I think the bias towards videos is because of the interactive and graphical nature of Smalltalk. Other programming languages, a simple text post with code snippets is usually enough but, with "environments full of awe and wonder" such as Squeak I believe only video can fully capture what is going on.
Personally, I like watching good demo videos of systems I am not familiar with, and not everyone is familiar with Smalltalk. It's easy to set TruffleSqueak up on your machine if you like to experiment on your own. Apart from that, the README.md includes a list of blog posts and papers.
Anyway, I'd really like to know how we could improve and make it more "practical to get more info". Any thoughts or suggestions?
Thanks for the feedback! We have plans to create a tutorial soon and run it virtually during SPLASH/ECOOP'20 [1] (I have to check why the tutorial page is no longer public).
One of the problems with attempting to propagate Smalltalk culture is that when your interaction with the machine doesn't resemble interacting with a teleprinter, then a wall of text becomes a poor medium for capturing it.
> I'd love to just hear more about your experience building this on top of Graal/Truffle.
There are lots of good resources for learning how to implement a language in Truffle. In addition to the official documentation and the GraalVM Slack, I often find myself looking at other GraalVM languages that are open source (e.g. Graal.js, SimpleLanguage, GraalPython). Also, the tooling available to language implementers is quite good (e.g. all debugging and profiling tools for Java, Truffle's language-agnostic tools, Ideal Graph Visualizer for analyzing Graal/Truffle graphs, Graal/Truffle command-line flags, ...).
> Any interesting or surprising anecdotes?
Supporting a Smalltalk system on the GraalVM definitely comes with interesting challenges, here are a couple of examples:
- Truffle is designed for building AST interpreters. Squeak is based on the Smalltalk-80 specification, which includes a well-defined bytecode set. For compatibility, you want a bytecode interpreter for Smalltalk. We even wrote a paper about how to do this with Truffle: https://fniephaus.com/2018/icooolps18-graalsqueak.pdf.

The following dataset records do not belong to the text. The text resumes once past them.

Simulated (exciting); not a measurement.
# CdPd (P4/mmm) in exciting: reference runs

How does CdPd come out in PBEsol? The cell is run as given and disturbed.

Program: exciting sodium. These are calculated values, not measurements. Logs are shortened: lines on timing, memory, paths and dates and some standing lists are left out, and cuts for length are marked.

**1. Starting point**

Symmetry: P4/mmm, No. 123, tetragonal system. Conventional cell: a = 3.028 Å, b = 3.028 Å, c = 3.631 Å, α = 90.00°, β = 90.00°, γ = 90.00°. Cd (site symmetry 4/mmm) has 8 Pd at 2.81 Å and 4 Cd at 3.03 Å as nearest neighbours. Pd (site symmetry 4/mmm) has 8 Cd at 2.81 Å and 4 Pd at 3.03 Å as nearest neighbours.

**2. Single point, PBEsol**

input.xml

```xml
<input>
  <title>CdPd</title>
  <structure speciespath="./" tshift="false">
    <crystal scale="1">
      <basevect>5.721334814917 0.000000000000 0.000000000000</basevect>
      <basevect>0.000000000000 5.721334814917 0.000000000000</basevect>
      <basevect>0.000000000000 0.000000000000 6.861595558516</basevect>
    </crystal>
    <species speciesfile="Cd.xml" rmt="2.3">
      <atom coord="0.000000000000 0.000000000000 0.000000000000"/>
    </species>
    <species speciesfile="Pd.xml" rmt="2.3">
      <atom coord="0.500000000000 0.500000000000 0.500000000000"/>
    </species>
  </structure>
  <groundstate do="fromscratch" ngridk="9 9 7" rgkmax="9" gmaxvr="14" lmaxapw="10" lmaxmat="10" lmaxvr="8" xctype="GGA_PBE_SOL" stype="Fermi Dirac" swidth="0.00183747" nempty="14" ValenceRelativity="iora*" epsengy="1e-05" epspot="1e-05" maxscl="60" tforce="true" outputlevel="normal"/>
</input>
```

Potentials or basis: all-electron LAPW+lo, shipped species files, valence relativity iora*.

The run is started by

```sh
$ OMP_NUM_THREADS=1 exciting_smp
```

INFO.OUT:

- Implementing some core Smalltalk mechanisms (e.g. allInstances, thisContext, becomeForward:, ...) and make them work well with the Graal compiler.
- Smalltalk is not just a language, but also a programming system. TruffleSqueak uses AWT/Swing for rendering the UI on GraalVM, and SDL2 when AOT-compiled with native image. Running UI applications with the Graal compiler, however, can yield interesting results. See for yourself: https://www.youtube.com/watch?v=wuGVyzUsEqE.
- Saving the image without breaking compatibility with the OpenSmalltalkVM and other Smalltalk VMs.
- Most languages are file-based, so Truffle's APIs are designed for files. In Smalltalk, everything -- even code -- is an object.
That bouncing atoms video just blew my mind. It took whole minutes, but it got so incredibly fast... Only to grind to a halt as soon as the workload changed just a little, haha.
I'd imagine you have a ton of bigger priorities, but being so hackable I wonder if there are easy tools within Graal/Truffle to hit that peak performance sooner and be stabler. I'd never expected it to stall so aggressively, probably worse than full GC.
The Graal compiler is known to be slow in terms of warmup. At the same time, it provides great peak-performance. However, and as you can see in the video, partial evaluation will trigger recompilation if the program is not "stable". And when you're interacting with an IDE, it will take quite some time for the IDE to become stable. Even worse, some things like debugging sessions will never be stable.
Of course, it doesn't make much sense to run your IDE at +60FPS. Squeak usually throttles the frame rate, and then the performance cliffs are harder to notice.
Nonetheless, the GraalVM team is very much aware of these problems and is actively working on them. We are only the first to visualize this in the form of an IDE. A couple of GraalVM releases ago, they introduced libgraal [1], which improved compilation times significantly. One idea to make this even better is to persist compiled code from the JIT, so that it can be reused the next time you run the program/IDE. Morphic, Squeak's UI framework, is unlikely to change and could be warmed up in advance.
Truffle team lead here. Yes we are working full steam on improving warmup and delays caused by going back to the interpreter in unexpected cases. Expect bigger improvements in this area soon.
That being said, we cannot do it all on the Truffle side without help of the language implementation. Truffle languages speculate on certain aspects of the program data. If they do so, then we need to deoptimize and invalidate the optimized code when this speculation is violated. So the stability of the language implementation really is an important factor. Questions like "do we need to speculate on this value being constant or does give us enough benefit to justify the deoptimization overhead?" need to be answered by the language implementation and not the Truffle framework. Afaik this was not a priority for TruffleSqueak so far, but it might be in the future. So there are potentialy future improvements also on the TruffleSqueak side.
Well, it is necessary to expose this to language implementations to reach good performance. If we could reach the same performance otherwise, we would not expose it, as it makes implementing Truffle languages more complicated. Unfortunately automating the specializing part is an unsolved research question for a method based compiler (deserves its own PhD). Other trace based meta-compilation approaches (e.g. PyPy) have an advantage here, but disadvantages in other areas.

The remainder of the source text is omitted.